Inventory that doesn’t directly fulfill customer needs is excessive, and should be reduced to a level that’s supported by the reliability and consistency of a process or value stream. Excessive inventory is often the result a company producing or holding “just in case” inventories, built or purchased to protect against production downtime, production delays, poor quality, or other problems. These other problems need to be addressed so that an organization can reduce inventory. Otherwise, an organization will likely get in trouble by cutting inventories too much if they haven’t first increased the reliability of the supply chain.
The problem with excess inventory is that it increases costs, reduces available storage space, can become damaged, the shelf-life can expire, and extra resources are needed to manage it.
The waste of waiting includes any idle time caused by the asynchrony of two or more interdependent processes. Operators and equipment at one step of the process end up at a standstill waiting for the second process to catch up. Eliminating this waste makes your processes more efficient, saving you time and money.

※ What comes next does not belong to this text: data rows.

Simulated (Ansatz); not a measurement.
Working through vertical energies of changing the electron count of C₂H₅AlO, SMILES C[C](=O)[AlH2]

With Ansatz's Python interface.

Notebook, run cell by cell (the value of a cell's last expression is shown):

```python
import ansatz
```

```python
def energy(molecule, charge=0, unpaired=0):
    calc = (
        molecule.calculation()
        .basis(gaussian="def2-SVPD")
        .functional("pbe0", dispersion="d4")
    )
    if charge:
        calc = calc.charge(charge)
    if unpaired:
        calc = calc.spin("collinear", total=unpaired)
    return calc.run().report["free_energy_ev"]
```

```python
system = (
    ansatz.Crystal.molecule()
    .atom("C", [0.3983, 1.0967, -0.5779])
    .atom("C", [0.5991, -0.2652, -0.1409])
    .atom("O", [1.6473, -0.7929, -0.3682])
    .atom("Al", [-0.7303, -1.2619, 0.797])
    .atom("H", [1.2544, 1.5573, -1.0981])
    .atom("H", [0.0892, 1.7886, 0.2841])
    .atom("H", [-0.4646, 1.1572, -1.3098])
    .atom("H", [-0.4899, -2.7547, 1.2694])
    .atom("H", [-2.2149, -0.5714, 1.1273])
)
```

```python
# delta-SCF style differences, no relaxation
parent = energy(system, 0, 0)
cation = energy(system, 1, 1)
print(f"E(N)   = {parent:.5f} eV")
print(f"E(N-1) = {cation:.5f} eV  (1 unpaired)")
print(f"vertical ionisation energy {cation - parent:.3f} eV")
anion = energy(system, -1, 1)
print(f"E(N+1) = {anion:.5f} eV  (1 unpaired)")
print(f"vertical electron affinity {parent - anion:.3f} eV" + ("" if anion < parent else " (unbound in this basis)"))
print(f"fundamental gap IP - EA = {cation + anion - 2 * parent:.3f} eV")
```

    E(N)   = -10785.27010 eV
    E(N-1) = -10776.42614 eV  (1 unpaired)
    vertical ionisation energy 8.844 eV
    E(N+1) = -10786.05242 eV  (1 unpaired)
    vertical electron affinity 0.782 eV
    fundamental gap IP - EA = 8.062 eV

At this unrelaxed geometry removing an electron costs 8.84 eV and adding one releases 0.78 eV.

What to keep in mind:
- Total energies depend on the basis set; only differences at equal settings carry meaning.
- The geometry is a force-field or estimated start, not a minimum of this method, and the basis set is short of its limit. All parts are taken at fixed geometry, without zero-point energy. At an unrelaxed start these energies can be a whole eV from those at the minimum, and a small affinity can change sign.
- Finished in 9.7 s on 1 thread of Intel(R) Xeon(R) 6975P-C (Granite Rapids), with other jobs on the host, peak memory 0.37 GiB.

The waste of defects includes quality errors that invariably cost you much more than you expect, as each defective product necessitates more work or replacement, wasting resources and materials, and can lead to lost customers.
This can be considered the worst of all the wastes because it leads to other wastes and hides the need for improvement. This waste occurs when production exceeds customer requirements, which in turn leads to high levels of inventory which, as you will see, hides many of the problem-areas within your organization. Your goal, therefore, should be to only make what is required when it is required.
Transportation waste is the movement of materials that does not directly correspond to some value-adding process. This can be very costly for your business, as you must pay for the time and machines involved in this wasteful process. It should be minimized in order to reduce delays, reduce the risk of handling-induced damage and eliminate non value added process steps and costs.
Overprocessing waste is putting more work into producing the product than the customer values. To eliminate this waste, your goal should be to only do the amount of processing which is both useful and necessary and no more.
Every employee in every organization has the ability to identify and eliminate waste in their work. Empowering staff to be change agents by providing them with the leadership, methodology, and tools they need to improve their work results in a sustainable culture of continuous improvement.